Global recognition of SAIDs
Content-Derived Identifiers in the Semantic Engine
Built into the Semantic Engine is a particular kind of identifier called a SAID (Self-Addressing Identifier). Unlike traditional identifiers that are assigned to a resource, SAIDs are derived directly from the content itself. They are computed—typically using cryptographic hashing—so the identifier is intrinsically bound to the exact bytes of the resource it represents.
These identifiers are not designed to be human-friendly. They are long, opaque strings. But that trade-off enables something more important for research and data systems: verification. If a resource is referenced by a SAID, you can independently confirm that what you have is exactly what was intended. If the content changes, the identifier no longer matches. In that sense, SAIDs are tamper-evident and self-authenticating.
Why Identifier Types Matter in Standards
Many specifications—particularly in research data and interoperability frameworks—depend on identifiers and are explicit about what types are allowed. This ensures consistency, portability, and long-term usability across systems.
One commonly accepted class is the URN (Uniform Resource Name). Because URNs are standardized and designed for persistence, they are frequently permitted in specifications where long-lived, location-independent identifiers are required.
IANA and Global Recognition
The Internet Assigned Numbers Authority (IANA) is responsible for coordinating key elements of the internet’s infrastructure, including identifier namespaces. When IANA registers a namespace, it becomes part of the globally recognized technical foundation used across systems and standards.

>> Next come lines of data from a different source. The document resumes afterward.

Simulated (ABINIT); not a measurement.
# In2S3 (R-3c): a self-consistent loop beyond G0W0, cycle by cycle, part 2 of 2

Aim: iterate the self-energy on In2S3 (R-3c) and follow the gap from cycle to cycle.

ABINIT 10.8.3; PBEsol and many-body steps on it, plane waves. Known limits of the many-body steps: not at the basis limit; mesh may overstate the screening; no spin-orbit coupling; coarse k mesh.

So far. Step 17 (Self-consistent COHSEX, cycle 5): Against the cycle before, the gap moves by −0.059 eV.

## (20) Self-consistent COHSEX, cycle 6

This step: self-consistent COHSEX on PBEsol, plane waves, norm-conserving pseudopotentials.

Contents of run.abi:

SAIDs have now been formally registered with IANA as a new URN namespace: urn:said. This elevates them from an ecosystem-specific mechanism to a globally recognized identifier scheme.
URNs vs URLs
A URN identifies what something is, while a URL (Uniform Resource Locator) identifies where something is located.
URNs are not inherently resolvable—you cannot simply use one to retrieve a resource without additional infrastructure. Instead, they are designed to be persistent names that systems can interpret.
SAIDs fit naturally into this model but add an important property: because they are content-derived, they can be independently verified. Anyone can build a resolver that retrieves content and checks whether it matches the SAID. Trust does not depend on the resolver—it depends on the content itself.
Implications for Research Data Infrastructure
The registration of urn:said means that SAIDs can now be used anywhere URNs are accepted. This has direct implications for research data standards and infrastructure.
The Semantic Engine already uses SAIDs to generate secure, tamper-evident identifiers. With official URN recognition, those identifiers can now integrate cleanly into broader ecosystems—supporting interoperability across repositories, metadata standards, and distributed workflows.
This represents a shift in how identifiers function within research systems. Instead of relying solely on assigned names backed by registries, systems can incorporate identifiers that are self-verifying by design. For research data—where integrity, provenance, and reproducibility are central concerns—this provides a stronger and more flexible foundation.
– Written by Carly Huitema